Well, this is a musical site! So we can’t help blowing the horn for Bamberg’s booming music scene today and in the past – the Symphony Orchestra is far from the whole story. It goes back a long way: the medieval Bamberg Manuscript preserves 100 vocal pieces of the 14th Century and sacred music is still a mainstay of the city, famous for its church choirs (such as the Oratorienchor, founded in 1835) and Easter passions.
There’s also a thriving early music scene and Bamberg boasts several beautiful historic church organs, which are still played in recitals today, as well as one of Germany’s leading firms of historic keyboard builders, J.C. Neupert. And of course music is everywhere in Bamberg’s schools and University. Brass bands used to play special music in church, including a local speciality, the Tusch or ‘tucket’ (a kind of fanfare) and they still flourish today in Bamberg – as do all kinds of music: in February 2005 Bamberg held its second ‘Klezmer Days’. And music breathes the open air of Bamberg’s pretty streets and gardens – summer sees serenades played in the pretty Rose Garden of the Prince-Bishops’ New Residence and in the grounds of the Seehof Palace 3 km outside the city.
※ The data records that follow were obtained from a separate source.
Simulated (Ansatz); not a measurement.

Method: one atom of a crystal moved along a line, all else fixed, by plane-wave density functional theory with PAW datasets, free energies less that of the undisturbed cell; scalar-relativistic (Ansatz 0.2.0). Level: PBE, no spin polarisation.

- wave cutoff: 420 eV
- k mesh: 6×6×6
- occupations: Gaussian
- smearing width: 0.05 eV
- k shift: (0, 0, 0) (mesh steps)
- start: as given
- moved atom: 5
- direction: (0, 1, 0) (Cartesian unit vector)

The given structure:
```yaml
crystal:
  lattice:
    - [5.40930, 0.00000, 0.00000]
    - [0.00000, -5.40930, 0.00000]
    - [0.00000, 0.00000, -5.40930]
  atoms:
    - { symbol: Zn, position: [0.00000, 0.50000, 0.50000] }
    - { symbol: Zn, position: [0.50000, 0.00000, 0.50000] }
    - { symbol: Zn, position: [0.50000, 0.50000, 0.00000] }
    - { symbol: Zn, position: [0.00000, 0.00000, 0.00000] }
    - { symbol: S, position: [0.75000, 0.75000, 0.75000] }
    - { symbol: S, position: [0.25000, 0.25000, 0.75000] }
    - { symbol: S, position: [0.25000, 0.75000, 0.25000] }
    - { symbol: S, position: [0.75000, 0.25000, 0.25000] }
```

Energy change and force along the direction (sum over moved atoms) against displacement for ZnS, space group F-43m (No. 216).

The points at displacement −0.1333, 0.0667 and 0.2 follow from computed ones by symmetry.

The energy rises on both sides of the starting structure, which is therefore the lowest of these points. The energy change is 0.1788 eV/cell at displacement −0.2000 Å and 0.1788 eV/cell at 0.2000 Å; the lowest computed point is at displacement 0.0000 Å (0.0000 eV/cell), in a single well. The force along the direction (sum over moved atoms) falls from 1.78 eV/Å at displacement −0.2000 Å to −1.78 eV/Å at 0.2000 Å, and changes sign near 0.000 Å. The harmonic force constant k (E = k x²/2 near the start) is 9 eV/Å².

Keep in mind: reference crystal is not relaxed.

But Bamberg has so much more to offer. The Romantic writer ETA Hoffmann worked at the city’s new theatre from 1808-1813 and, although he famously called his time here ‘the worst of all bad times’, his name lives on in the E.T.A.-Hoffmann-Theater. For a more intimate experience Bamberg boasts Germany’s smallest stage, the Brentano Theater – less than 2m˛! – as well as a children’s theatre and puppet theatres. There are cinemas and two yearly film festivals, one devoted to shorts; a poetry ‘slam’ contest; and a rich choice of museums and galleries – from the Franconian Beer Museum to early Islamic art via one of the finest private collections of exquisite 18 th Century German porcelain from Meissen, belonging to the family of the Bamberg chocolate manufacturer Ludwig from Aachen.
And, reflecting Bamberg’s religious past, the Diocesan Museum houses a unique collection of medieval Christian vestments while the City Library preserves some of the most spectacular illuminated manuscripts of the Middle Ages (now available on CD-ROM, so you can carry on leafing through them at home).
And of course… the Crib Museum, testament to one of Bamberg’s other most famous and traditional crafts. For more than four centuries Bamberg has celebrated Advent and Christmas as well as Easter with elaborate sculpted cribs, the townsfolk competing with one another to produce the finest displays. Now the Society of Bamberger Friends of the Crib watches over the continuation of this popular art-form, now taught in a Crib School, and organizes tours, exhibitions and competitions.
Another popular pastime with religious origins are the parish street-festivals, the most famous being the Sand district’s Sandkerwa, commemorating Bamberg’s medieval hospice, Saint Elizabeth, while the whole city joins in the Corpus Christi procession – not to mention the beer festival and Antiques Weekend: Bamberg’s antique shops and auction houses are a powerful magnet for dealers, collectors and shoppers.